Skip To Content

The Purgatory Database

So the NMRShiftDB
and our comparison to Modgraph and CSEARCH
has caused quite a stir.

Currently we are still awaiting Modgraph’s response on the following two
points:

  1. What
    is the overlap between NMRShiftDB and Modgraph’s NMR prediction databases?
    Further, with several different database sources how much duplication of data
    exists across the Modgraph databases?
  2. Once that overlap is removed from the dataset, what is the final deviation produced by NMRPredict?

Modgraph’s website currently claims the following two statements:

"Modgraph NMRPredict shows itself to be the most accurate carbon 13 NMR
predictor in an independent evaluation!"

"NMRPredict now contains the world’s largest collection of NMR data –
over 424,632 records in total!" (>345,000 are 13C records)

Let me tackle each statement one by one:

On accuracy:

Well I think we all know where we stand. Modgraph claims a greater accuracy
than us, but the question remains about their overlap and the validity of their
most recent results. Meanwhile, based on our evaluation of the NMRShiftDB we
have worked on tweaking our algorithms for version 11 and I will have some new
results to report soon. Stay Tuned.

On "the world’s largest collection of NMR data"
(>345,000 records of 13C NMR data):

If you go to Modgraph’s website here,
you will see how they handle predictions when there is an exact match in the
database. You may also notice on the right pane that there are MANY exact
matching records in the database. In fact, it turns out that there are 25
matching records in the database for Yohimbine within Modgraph NMRPredict
version 3.8.22. However, when you drill down into the database, you will
discover that these aren’t exact matches at all, just different stereoisomers
of Yohimbine, as well as from different sources with different experimental conditions.

But it did give us an idea on a quick experiment to run.

I ran a prediction for Benzene in Modgraph NMRPredict Version 3.8.22. The
prediction was very accurate. It turns out that there are 56 exact structure
matches for benzene in their prediction database. 56! And it appears to me that these matches are all logged
as DIFFERENT database records.

Off the
top of my head I ran a few more predictions:

38 exact structure matches for toluene

32 exact matches for acetone

39 exact matches for catechin

First of all, let me stress that it is very important to have different hits
in the database from different sources. For example, entering different solvent
data helps achieve solvent specific prediction. But my question is, are these indeed reported as different records as it appears? If so, this simply bloats the number of
records in the database and can be perceived as a very misleading number to
quote to the public when talking about NMR prediction. Is quoting the number of
records really a useful statistic to measure?

I think that a user would be more
interested in the number of unique compounds in a database.

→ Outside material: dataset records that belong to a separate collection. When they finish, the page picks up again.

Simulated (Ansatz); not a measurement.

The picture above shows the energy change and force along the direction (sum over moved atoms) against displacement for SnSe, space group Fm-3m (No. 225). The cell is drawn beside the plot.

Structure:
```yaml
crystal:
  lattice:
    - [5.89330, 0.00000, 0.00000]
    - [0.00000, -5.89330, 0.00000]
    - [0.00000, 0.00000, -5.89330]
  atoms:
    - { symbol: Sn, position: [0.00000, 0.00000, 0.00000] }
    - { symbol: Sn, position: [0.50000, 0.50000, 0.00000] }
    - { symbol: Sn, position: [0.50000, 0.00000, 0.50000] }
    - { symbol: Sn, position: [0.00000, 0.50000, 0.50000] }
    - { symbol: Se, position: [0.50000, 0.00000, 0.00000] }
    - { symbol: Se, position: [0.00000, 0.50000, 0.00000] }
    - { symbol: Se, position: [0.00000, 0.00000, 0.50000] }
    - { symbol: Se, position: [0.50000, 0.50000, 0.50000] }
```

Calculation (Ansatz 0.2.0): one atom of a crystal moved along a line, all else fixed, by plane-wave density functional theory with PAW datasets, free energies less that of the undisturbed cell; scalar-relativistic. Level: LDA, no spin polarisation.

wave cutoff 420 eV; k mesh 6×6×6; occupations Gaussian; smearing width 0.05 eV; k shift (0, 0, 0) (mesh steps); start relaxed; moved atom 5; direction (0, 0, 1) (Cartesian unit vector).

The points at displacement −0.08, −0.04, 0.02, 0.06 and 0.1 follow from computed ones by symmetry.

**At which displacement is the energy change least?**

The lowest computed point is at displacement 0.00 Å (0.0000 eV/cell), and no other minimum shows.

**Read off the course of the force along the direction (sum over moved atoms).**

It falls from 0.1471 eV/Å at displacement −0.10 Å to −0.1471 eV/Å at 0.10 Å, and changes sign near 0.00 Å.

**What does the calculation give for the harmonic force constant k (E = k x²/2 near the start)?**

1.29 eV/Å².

In Modgraph’s defense, these records all seem to be different in some way.
They have different references, are in different solvents, temperatures,
concentrations, etc. Fair enough. But it should be known that in our software,
all this information is added in one record (click image to enlarge):

Benzeneacd

15 different sources for the CNMR assignments of benzene. Different
solvents, conditions, sources, references, etc. But keep in mind, all this
information is stored in and counted as one record!

We currently have over 186,000 records in our CNMR database. But these
represent unique structures in the database. If we have more than one source
for a chemical structure (and there are many, many instances) it all goes in
the same record. 

It seems like a good opportunity for me to explain exactly how ACD/Labs
builds prediction databases and why we do not import databases from external
sources.

Our database team culls the most recent literature, draws chemical
structures, and tabulates NMR assignments in what we like to call the purgatory
database
. Once entered, these data are screened and prioritized in a
way that ensures that the chemical shifts that have the most promise to improve
your predictions are on the top of the list. These records then sit in limbo
until one of our resident NMR spectroscopists is able to quality check, hence
the name purgatory.

We are often asked whether or not we would be willing to import data from
some other database such as SpecInfo, The Human Metabalome Project, NMRShiftDB,
Aldrich, etc.

Our answer is generally no. Our response is not because we question the
quality or validity of the data. It is simply because we have a purgatory
database that literally consists of hundreds of thousands of
compounds that are waiting for quality checking. This is data coming from the
most recent literature that we currently do not have in our database that is
prioritized in a way that is most beneficial to the structural diversity of our
databases.

This is the standard we have put in place and we truly believe it is the
best way for us to ultimately improve the prediction in our NMR software. If we
didn’t hold quality of science at a high standard within our company, we could
double the size of the database tomorrow by importing the entire purgatory
database as-is.

In closing, two conclusions from me:

  1. I believe that we have created the best practice to follow for the validation of prediction accuracy on an independent data set. Modgraph has apparently chosen not to follow this practice and have quoted very questionable numbers, in my opinion. If they aren’t going to produce those numbers in a consistent way, this is not a comparison and those numbers are meaningless with respect to ours. Again, we are open to suggestions on a better way or a different method. But those haven’t come either. Database issues aside, it’s the algorithms behind the predictions that are absolutely crucial. This is why the issue of overlap is so important. When ALL overlap is acknowledged and removed, it represents a fair measurement of algorithm performance.
  2. Modgraph currently has the largest collection of records in the world. But what’s important, the number of records, or the number of unique structures? For a database used to generate NMR predictions, the structural diversity of the database is key. While a large database of experimental values will likely improve NMR predictions, it has to be structurally diverse to be useful in the real world.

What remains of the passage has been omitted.